The manner in which Monday IWM Expirations will expire when expiration Monday lands on a holiday is consistent with the manner in which Monday SPY and QQQ Expirations currently expire under the same circumstances. The Exchange believes that allowing Monday IWM Expirations that expire on a holiday to fall on the following business day, as opposed to the prior business day (as applicable to Wednesday and Friday expirations that expire on a holiday), removes impediments to and perfects the mechanism of a free and open market and national by permitting such Monday expirations to occur closer in time to the scheduled expiration date of the series, which may be more representative of anticipated market conditions. Additionally, the proposed rule change to except Monday and Wednesday IWM Expirations from the prohibition on Short Term Option Series expiring in the same week in which monthly option series on the same class expire is consistent with the same exception that currently applies to Monday and Wednesday SPY and QQQ Expirations. The proposed rule change is designed to provide consistency for investors and mitigate any potential confusion regarding weekly listings each week of the month.

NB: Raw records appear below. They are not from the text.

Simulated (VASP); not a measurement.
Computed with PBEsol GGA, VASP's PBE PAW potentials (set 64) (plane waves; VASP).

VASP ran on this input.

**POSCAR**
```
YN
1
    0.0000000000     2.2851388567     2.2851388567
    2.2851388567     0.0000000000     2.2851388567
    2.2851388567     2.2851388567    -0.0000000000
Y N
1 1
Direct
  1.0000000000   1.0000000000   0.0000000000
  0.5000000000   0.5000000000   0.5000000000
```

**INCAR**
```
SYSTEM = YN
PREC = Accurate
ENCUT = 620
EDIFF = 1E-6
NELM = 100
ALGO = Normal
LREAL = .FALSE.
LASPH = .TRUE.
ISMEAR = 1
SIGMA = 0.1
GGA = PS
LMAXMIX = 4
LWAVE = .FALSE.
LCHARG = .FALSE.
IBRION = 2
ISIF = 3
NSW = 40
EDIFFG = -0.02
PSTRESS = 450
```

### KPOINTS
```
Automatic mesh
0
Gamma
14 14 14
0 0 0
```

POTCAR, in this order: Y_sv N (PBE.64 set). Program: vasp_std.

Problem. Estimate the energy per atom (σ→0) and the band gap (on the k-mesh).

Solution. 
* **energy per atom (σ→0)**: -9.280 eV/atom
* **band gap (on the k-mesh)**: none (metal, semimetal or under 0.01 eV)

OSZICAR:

As stated herein, because monthly options expire on Fridays, Monday and Wednesday weekly options will not land on the same day.

The Exchange does not believe that listing series of P.M.-settled Monday and Wednesday expirations for options on IWM will have any adverse impact on fair and orderly markets as the Exchange already lists series with the same settlement and expirations for options on SPY and QQQ, as well as for weekly index options pursuant to the Nonstandard Pilot Program, and has not observed any adverse market impact in connection with the listing of these series. The Exchange represents that it already has an adequate surveillance program in place to detect and deter any manipulative trading in Monday and Wednesday expirations, including Monday and Wednesday IWM Expirations, and that it has the necessary systems capacity to support the listing and trading of the new series.

See supra note 8.

B. Self-Regulatory Organization's Statement on Burden on Competition

The Exchange does not believe that the proposed rule change will impose any burden on competition that is not necessary or appropriate in furtherance of the purposes of the Act. The Exchange does not believe that the proposed rule change will impose any burden on intramarket competition that is not necessary or appropriate in furtherance of the purposes of the Act as Monday and Wednesday IWM Expirations will be available for quoting and trading on the Exchange for all market participants. Therefore, all market participants will equally be able to transact in IWM series listed with Monday and Wednesday expirations for trading on the Exchange.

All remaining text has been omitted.